Proving the rationals are dense in R

Yes, $-m_2<m_1$, but we knew this anyway: $m_1$ and $m_2$ are positive integers, so $-m_2$ is negative and $m_1$ is positive.

Rudin introduces both $m_1$ and $m_2$ in order to avoid having to split the argument into cases depending on whether $x>0$, $x=0$, or $x<0$. If you simply take $m_1$ to be the minimal such that $m_1>nx$, you’re in trouble if $x$ is negative: $m_1=1$, which doesn’t do what you want.

Once you have $-m_2<nx<m_1$, you can use the well-ordering principle to set

$$k_0=\min\{k\in\Bbb N:-m_2+k>nx\}\;;$$

$\{k\in\Bbb N:-m_2+k>nx\}$ is non-empty, because it contains $m_1-(-m_2)$ so the well-ordering principle ensures that $k_0$ exists. Now let $m=-m_2+k_0$, and you can easily check that $m-1\le nx<m$.

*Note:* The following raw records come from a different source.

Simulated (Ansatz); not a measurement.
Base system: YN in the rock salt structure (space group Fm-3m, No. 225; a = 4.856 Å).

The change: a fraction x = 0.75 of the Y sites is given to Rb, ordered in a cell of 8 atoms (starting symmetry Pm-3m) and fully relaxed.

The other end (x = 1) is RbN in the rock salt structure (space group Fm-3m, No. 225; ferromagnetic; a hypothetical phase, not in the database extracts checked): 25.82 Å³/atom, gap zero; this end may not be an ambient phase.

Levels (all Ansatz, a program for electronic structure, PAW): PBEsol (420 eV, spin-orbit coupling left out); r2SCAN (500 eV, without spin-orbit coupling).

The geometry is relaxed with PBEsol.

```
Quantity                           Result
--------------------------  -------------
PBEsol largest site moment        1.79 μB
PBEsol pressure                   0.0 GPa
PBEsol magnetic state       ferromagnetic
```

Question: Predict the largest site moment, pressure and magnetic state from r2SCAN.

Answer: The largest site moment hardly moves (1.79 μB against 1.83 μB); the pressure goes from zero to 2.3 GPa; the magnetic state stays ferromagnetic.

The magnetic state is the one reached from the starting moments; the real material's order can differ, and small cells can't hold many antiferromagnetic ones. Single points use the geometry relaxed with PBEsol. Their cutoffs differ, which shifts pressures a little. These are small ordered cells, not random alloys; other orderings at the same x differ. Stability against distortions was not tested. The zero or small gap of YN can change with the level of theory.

The whole proof seems to hinge on (1) Archimedian property, and (2) well ordering principle. While Rudin states and proves Archimedian property, just prior to the proof that we are discussing, well ordering principle is not mentioned by Rudin anywhere in his book, neither before nor after the current proof. Assuming something that is not stated anywhere in the book, is not a good proof strategy, especially in subjects like real analysis.

The proof seems rather oddly written. I find it more intuitive to note that $nx-ny>1$ implies there must be an integer between $ny$ and $nx$. Look at $m=\lfloor ny\rfloor+1$.